Looking at the bottom right-hand corner of the portraits, there is a painting of one of the hotshots’ fire trucks, which they called “buggies.” The hotshots traveled both locally and nationally fighting wildfires in two buggies, a superintendent truck, and a chase truck. While the buggies and pick-up trucks were used to store and transport equipment, tools, backpacks, personal gear, fuel, and drip torches to and from wildfires, they were also the place where the hotshots slept, told jokes, listened to music, and bonded. Also in this segment of the mural are the words “Esse Quam Videri,” a Latin phrase meaning: “To be, rather than to seem.” This was the motto for the hotshots, which speaks to their commitment to genuineness and integrity: “Don’t pretend to be something that you are not.” The buggy and this motto were two things that all the hotshots shared and is the reason for including these items in this section of the mural alongside their portraits.
Far Right Panel
The very last panel on the right-hand side depicts the American flag with the wildland firefighter purple stripe and the number 19, with 19 stars in the usual blue area of the American flag. Also, inspired by banners and merch at the Granite Mountain Interagency Hotshot Crew (GMIHC) Learning and Tribute Center, the artist added small excerpts from Eric Marsh’s “Who We Are” letter. According to Darrell Willis, former Division Chief of the Prescott Fire Department, this letter was written because superintendent Eric Marsh wanted to share the story of the GMIHC and get the city’s approval for the Hotshot team and funding.
The Full Rendition of the “Who We Are” Letter:
“Who are the Granite Mountain Hotshots? This is a simple question with a complex answer. We are many things to many different people.
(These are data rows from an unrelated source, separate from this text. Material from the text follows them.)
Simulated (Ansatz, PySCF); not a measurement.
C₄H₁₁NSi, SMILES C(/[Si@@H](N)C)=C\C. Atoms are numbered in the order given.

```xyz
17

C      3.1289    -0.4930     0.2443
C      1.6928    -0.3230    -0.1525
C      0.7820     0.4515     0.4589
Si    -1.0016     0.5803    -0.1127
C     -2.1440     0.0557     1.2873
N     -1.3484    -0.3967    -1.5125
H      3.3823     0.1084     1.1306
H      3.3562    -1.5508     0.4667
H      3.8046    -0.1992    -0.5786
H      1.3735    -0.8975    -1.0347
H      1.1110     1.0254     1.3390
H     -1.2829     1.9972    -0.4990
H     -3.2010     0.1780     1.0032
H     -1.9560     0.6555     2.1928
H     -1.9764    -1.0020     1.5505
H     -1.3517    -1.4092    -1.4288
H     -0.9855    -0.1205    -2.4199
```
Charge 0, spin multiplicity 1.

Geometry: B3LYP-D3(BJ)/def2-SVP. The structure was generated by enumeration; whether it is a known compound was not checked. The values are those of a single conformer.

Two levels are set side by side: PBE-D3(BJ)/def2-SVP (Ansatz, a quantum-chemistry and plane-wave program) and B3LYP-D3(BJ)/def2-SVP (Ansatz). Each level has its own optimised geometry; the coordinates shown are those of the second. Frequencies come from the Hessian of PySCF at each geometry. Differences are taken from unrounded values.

To our peers, the 111 other Interagency Hotshot Crews in the nation, we are an oddity. In a workforce dominated by Forest Service and other federal crews, we have managed to do the impossible; establish a fully certified IHC program hosted by a municipal fire department. As remarkable and hard-won as this achievement is, we are odd for other reasons, too. We look different. Not because our buggies are white instead of green, but because we smile a lot. We act differently. We are positive people. We take a lot of pride in being friendly and working together, not just amongst ourselves, but with other crews, citizens, etc. We are problem solvers. We like to show up to a chaotic and challenging event, and immediately break it down into manageable objectives and present a solution. Quite often, we solve problems for people that they don’t even know they have. These things are possible because our folks are smart, motivated, and highly trained professionals that don’t see any task as “beneath” them.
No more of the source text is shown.